Speaking of mandate—if you’re not interested in running, you should at least vote. When next year’s Exec call out the uni during Academic Board meetings, or decorate the Hub with weed mat, or do whatever else it is that they do, it would be helpful if they could fall back on something a bit more substantial than “almost 12 per cent of students voted for me!”
Anyway, there’s a lot that needs to happen at VUWSA next year, so if you’re looking to build a policy platform here are some things that are likely to gain the media’s (Salient’s) approval:
A new VUWSA flag. Clearly, VUWSA needs a new flag, both to show its burgeoning independence from NZUSA, and to distract students from the underwhelming Service Level Agreement that VUWSA’s negotiating with the University. One caveat: unless I have the option of voting for original, non-sucky designs like “Te Pepe” or “Fire the Laser!” or “Eggsplosion”, I pretty much cbf. Anybody who commits to holding a binding referendum on a new VUWSA flag in which ALL submissions are open to public vote will receive a glowing writeup.

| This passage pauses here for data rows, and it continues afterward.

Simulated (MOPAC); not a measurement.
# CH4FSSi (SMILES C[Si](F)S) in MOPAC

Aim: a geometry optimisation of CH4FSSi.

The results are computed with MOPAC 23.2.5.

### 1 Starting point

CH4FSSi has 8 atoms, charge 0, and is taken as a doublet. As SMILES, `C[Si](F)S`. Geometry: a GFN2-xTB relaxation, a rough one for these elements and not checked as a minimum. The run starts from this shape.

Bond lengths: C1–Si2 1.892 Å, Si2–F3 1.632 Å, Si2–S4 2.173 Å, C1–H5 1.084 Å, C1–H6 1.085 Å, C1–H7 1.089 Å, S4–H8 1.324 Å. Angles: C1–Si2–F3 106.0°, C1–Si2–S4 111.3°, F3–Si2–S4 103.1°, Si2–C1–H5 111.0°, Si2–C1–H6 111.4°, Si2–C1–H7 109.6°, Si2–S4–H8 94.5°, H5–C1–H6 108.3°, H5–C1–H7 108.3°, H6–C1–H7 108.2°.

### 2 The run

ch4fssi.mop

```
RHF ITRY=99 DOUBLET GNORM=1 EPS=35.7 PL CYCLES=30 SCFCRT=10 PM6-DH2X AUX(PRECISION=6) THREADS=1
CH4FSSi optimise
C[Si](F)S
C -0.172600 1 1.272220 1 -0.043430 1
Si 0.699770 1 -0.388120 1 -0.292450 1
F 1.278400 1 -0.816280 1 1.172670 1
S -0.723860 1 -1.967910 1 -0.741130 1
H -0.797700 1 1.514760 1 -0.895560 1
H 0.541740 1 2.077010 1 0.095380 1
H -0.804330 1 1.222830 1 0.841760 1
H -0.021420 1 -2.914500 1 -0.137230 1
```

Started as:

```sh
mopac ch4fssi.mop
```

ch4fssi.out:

Annual music video awards. This kind of utterly meaningless event is the perfect way to arbitrarily raise VUWSA’s profile. Chuck in some race-baiting and watch the inevitable Guardian, Atlantic and Washington Post thinkpieces pour in.
More funding for Salient. Obviously. Like, what else does VUWSA do?
Equipment for DIY nap rooms. Okay, so actual nap rooms didn’t happen. But with a pillow and some VUWSA-provided antihistamines, the world is your sleep lab.
Build a slide into town. At the Technical University of Munich, students can slide their way to class. Unlike those stereotypically studious Germans, the impulse for those of us at Kelburn is slide somewhere a bit less grim. VUWSA will probably have a spare $45,000 next year, so why not?